Give This Baby a Medal for Real!

Jun 13, 2007 | Blog

I love tasting ‘blind’ not because I worry about showing coarse bias for or against wines, but because I worry about the subtle psychological phenomenon of ‘auto-suggestion,’ by which one is influenced by one’s own–often unconscious–preconceptions.  However, I can’t always taste blind, for the simple reason that I don’t always have someone around to ‘shuffle the deck,’ as it were, by obscuring bottles or scrambling glasses.

I didn’t taste Santa Rita’s “Medalla Real” Cabernet Sauvignon 2004 wine blind, and as a result, I sensed my own hesitation when scoring it:  Can a $19 wine really be this good, even if it comes from Chile’s Maipo Valley, one of the world’s prime Cab sources?  Do I really want to drop 92 points on a wine at this price point, at the risk of being thought a soft touch?

So, just to be sure, I stuck it in the refrigerator (more on this below) to look at it again on the following evening.  And the wine looked even better on the second night than it did when first opened.

It looked pretty damned good on the first night, and that is saying something, since that happened to be a birthday of mine with a zero in the second digit.  I mention this only because, given the occasion, I naturally dug something special out of my cellar, namely, 1982 Gruaud Larose.  Which rocked.  I tasted this Medalla Real after checking out the Gruaud, and was amazed to find some hints of commonality:  light cedar notes, subtle graphite tinges, a mineral edge, and a vaguely earthy backnote.

To be sure, there were about a dozen other notes that the Gruaud Larose brought to the table that the Santa Rita couldn’t muster, but I won’t belabor this with a comprehensive rundown.  On the other hand, the Santa Rita had a lot of punchy, dark berry fruit that the Bordeaux couldn’t match, and which may actually be more appealing to those who aren’t accustomed to the vaguely musty charms of 25 year-old wines.

The upshot of all this is clear:  Santa Rita’s Medalla Real is, in its top vintages, a spectacular over-achiever and a remarkable value, and this rendition surely fits that bill.  With a core of blackberry and black cherry fruit that is fully ripe but still bright and not at all chunky and sweet (as is distressingly true of many reds from over the mountains in Argentina), this is a winner even before you get to the accent notes of tobacco leaf, cedar, spices, and graphite.

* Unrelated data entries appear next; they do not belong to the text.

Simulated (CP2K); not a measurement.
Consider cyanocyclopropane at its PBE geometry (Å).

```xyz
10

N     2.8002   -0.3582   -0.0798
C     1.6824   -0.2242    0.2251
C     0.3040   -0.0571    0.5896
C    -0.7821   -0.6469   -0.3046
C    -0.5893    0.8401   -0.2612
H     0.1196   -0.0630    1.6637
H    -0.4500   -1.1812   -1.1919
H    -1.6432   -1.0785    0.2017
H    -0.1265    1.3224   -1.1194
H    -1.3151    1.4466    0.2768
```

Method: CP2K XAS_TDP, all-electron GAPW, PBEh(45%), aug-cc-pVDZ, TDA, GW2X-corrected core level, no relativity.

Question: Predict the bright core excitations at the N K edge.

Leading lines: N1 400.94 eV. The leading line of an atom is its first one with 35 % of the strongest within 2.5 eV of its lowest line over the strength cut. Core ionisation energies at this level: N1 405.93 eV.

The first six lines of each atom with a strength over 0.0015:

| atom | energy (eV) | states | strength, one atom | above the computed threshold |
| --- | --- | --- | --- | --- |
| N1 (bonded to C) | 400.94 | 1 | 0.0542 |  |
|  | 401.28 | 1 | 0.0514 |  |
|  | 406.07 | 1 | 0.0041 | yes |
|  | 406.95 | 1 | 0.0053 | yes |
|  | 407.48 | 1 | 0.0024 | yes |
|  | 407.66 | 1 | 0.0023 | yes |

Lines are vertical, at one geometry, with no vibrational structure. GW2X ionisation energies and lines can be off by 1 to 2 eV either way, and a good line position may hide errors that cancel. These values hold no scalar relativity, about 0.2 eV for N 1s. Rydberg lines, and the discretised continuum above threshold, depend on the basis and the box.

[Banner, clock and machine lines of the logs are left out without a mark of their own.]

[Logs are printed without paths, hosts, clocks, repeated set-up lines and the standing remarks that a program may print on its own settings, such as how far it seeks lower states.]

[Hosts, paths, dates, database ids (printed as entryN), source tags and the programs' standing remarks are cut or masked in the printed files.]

A last word on the fridge:  For overnight storage purposes, only a few brands of heavier-than-air preservative sprays can match the prophylactic powers of a refrigerator in warding off the degrading effects of oxygen on an opened bottle.  Even if you use such sprays, the fridge will work in tandem with them as a supplementary preservative, so remember to pitch that red into the icebox at the end of the evening–however counter-intuitive that may seem.

Moreover, with summer getting in gear here in the northern hemisphere, it is time to chill your reds before enjoying them.  Anything that isn’t straight out of my cellar gets a good 20 minutes in the fridge before tasting this time of year.  This is extremely important.  Reds at 72 degrees Fahrenheit are really too warm, and won’t have the freshness and focus they’ll show if cooled down a bit.  And if your red is poured at 78 degrees (not an uncommon room temperature in summer weather), you are committing vinous malpractice.